To: bentway who wrote (345428)8/3/2007 12:53:34 PM
From: tejek  Respond to of 1571443
 
Sign in Kent gets man a day in court

Issued a $125 ticket for advertising 'Impeach' Bush on public property

August 2, 2007
By Dave O'Brien

Record-Courier staff writer

For doing what he believes is expressing his First Amendment right to free speech, Kevin Egler has a trial date in Portage County Municipal Court in Kent.

The South Lincoln Street resident was issued a $125 ticket July 25 by Kent police officer Jerry Schlosser for "advertising on public property," according to court records.

His advertisement? A sign reading "Impeach," urging the impeachment of President Bush placed in a small public garden at the intersection of Main and Willow streets and Haymaker Parkway.

Egler, 45, said he has placed more than 450 anti-Bush signs in the Kent area.

Kent city ordinance 503.02 states "No person shall stick, post or attach any advertisement, poster, sign, handbill or placard of any kind or description upon any telegraph, telephone, railway or electric light pole within the city, nor upon any public building, voting booth, flagging, curbstone, walk, step stone or sidewalk, or write, print or impress or in any manner attach any notice or advertisement of any kind upon any public building, voting booth, flagging, curbstone, step, stone or sidewalk" that is the property of the city.

However, Egler said he believes the message on the sign he posted is at issue, not the act itself. He said he can show dozens of other examples of advertising on public property in the city, including U.S. Army recruitment posters, "for sale" signs and other handbills tacked to public property that have not attracted the same attention.

If he can't place them in Kent, Egler said he will move his operations to the Akron area.

Egler, who is not affiliated with any local anti-war groups, hosted a small gathering Tuesday with Chicago activist and poet Mario Penalver, who has undertaken an 800-mile walk from Chicago to Washington D.C. to protest the Iraq War and inspire dialogues on peace.

Joining Penalver are Denver-based activists Brother Raymond Schwab and Brother Elliott Nesch of Beit Shalom Ministries, an evangelical Christian ministry dedicated to protesting the war, who left Denver March 1 on their own mission to Washington D.C.
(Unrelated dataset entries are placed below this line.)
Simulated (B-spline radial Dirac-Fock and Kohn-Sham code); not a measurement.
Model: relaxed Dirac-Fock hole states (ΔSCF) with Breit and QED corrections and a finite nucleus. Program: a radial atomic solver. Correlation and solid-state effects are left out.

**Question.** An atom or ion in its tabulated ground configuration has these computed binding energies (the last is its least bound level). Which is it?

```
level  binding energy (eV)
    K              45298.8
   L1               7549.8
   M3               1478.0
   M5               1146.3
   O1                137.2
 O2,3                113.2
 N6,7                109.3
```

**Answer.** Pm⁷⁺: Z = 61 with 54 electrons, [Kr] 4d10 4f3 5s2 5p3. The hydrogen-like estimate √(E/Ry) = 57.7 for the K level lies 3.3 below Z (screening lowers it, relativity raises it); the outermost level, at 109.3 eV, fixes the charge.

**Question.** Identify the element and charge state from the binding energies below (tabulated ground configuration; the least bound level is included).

All three men attended Egler's hearing Wednesday, picketing outside the Kent courthouse with signs saying "Honk for peace" and "Impeach Bush."

The three activists said they are disturbed by what they believe is a political motive behind the ticket.

"We need to be more vigilant in times of war to protect our liberties," Schwab said.

"We can't let fear compromise our Constitution," Penalver said.

Judge John Plough set a pretrial for Aug. 9 and a trial for Aug. 16.